User: Password:
Subscribe / Log in / New account

Kernel development

Brief items

Kernel release status

The current 2.6 kernel is still 2.6.7; it has been almost a month since that release (which happened on June 15) and no 2.6.8 prepatches have yet come out.

Linus's BitKeeper tree continues to grow, though at a slower rate. Recent additions include a new, faster scrolling mode for framebuffer consoles, a serial ATA update, various architecture updates, many fixes for a new series of locking bugs reported by the Stanford checker, a fix for a /proc permissions bug (see below), and lots of fixes.

The current tree from Andrew Morton is 2.6.7-mm6. Recent additions to -mm include packet writing support for DVD-RW and CD-RW drives, a new set of scheduler tweaks, an IDE update and various fixes.

The current 2.4 prepatch is 2.4.27-rc3, which was released by Marcelo on July 3. Very few patches were added this time around; things would appear to be stabilizing toward the 2.4.27-final release.

Comments (none posted)

Kernel development news

Quote of the week

The stuff that's gone around looks minor. It's not like they're teaching sched.c to play cpu tetris for gang scheduling or Kalman filtering profiling feedback to stripe tasks using different cpu resources across SMT siblings or playing graph games to meet RT deadlines, so it doesn't look like very much at all is going on to me.

It's pretty obvious why everyone and their brother is grinding out purported scheduler rewrites: the code is self-contained, however, nothing interesting is coming of all this. Never been for have so many patches been written against the same file, accomplishing so little.

-- William Lee Irwin would like to see more ambitious scheduler patches.

Comments (1 posted)

TCP window scaling and broken routers

Every TCP packet includes, in the header, a "window" field which specifies how much data the system which sent the packet is willing and able to receive from the other end. The window is the flow control mechanism used by TCP; it controls the maximum amount of data which can be "in flight" between two communicating systems and keeps one side from overwhelming the other with data.
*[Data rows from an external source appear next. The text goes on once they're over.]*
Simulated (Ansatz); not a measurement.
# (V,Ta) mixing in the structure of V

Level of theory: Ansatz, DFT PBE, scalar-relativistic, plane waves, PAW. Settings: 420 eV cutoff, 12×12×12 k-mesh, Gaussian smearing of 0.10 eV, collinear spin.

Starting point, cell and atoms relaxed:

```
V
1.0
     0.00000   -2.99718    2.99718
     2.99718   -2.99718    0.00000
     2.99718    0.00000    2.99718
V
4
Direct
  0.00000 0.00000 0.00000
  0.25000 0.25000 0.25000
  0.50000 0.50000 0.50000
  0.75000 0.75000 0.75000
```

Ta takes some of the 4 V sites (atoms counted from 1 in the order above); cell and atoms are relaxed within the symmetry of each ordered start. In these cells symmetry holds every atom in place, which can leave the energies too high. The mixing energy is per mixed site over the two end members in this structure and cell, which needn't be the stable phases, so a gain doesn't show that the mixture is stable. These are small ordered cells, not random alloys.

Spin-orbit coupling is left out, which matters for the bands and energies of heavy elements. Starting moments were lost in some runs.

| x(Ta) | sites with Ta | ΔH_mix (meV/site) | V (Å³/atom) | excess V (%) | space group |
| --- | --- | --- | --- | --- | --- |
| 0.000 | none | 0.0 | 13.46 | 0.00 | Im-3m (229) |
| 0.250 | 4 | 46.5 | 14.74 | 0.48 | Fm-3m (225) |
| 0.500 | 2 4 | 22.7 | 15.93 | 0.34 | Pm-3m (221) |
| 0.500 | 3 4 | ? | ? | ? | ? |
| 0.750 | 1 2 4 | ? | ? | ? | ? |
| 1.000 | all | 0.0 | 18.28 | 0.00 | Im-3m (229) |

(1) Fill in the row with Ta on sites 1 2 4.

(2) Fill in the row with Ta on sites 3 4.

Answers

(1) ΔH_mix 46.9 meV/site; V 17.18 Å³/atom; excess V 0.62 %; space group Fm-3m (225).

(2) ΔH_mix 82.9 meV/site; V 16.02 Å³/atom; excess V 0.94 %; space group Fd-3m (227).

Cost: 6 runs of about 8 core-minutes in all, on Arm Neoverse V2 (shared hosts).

In the early days of TCP, windows tended to be relatively small. The computers of that age did not have huge amounts of memory to dedicate toward buffering network data, and the available networking technology was not fast enough to make use of a larger window in any case. Modern network interfaces can handle larger packets and keep more of them in flight at any given time; they will perform better with a larger window. Some kinds of high-speed long-haul links can have very high bandwidth, but also high latency. Keeping that sort of pipe filled can require a very large window; if a sending system cannot have a large number of packets in transit at any given time, it will not be able to make use of the bandwidth available. For these reasons, good performance can often require very large windows.

The TCP window field, however, is only 16 bits wide, allowing for a maximum window size of 64KB. The TCP designers must have thought that nobody would ever need a larger window than that. But 64KB is not even close to what is needed in many situations today. The solution to this problem is called "window scaling." It is not new; window scaling was codified in RFC 1323 back in 1992. It is also not complicated: a system wanting to use window scaling sets a TCP option containing an eight-bit scale factor. All window values used by that system thereafter should be left-shifted by that scale factor; a window scale of zero, thus, implies no scaling at all, while a scale factor of five implies that window sizes should be shifted five bits, or multiplied by 32. With this scheme, a 128KB window could be expressed by setting the scale factor to five and putting 4096 in the window field.

To keep from breaking TCP on systems which do not understand window scaling, the TCP option can only be provided in the initial SYN packet which initiates the connection, and scaling can only be used if the SYN+ACK packet sent in response also contains that option. The scale factor is thus set as part of the setup handshake, and cannot be changed thereafter.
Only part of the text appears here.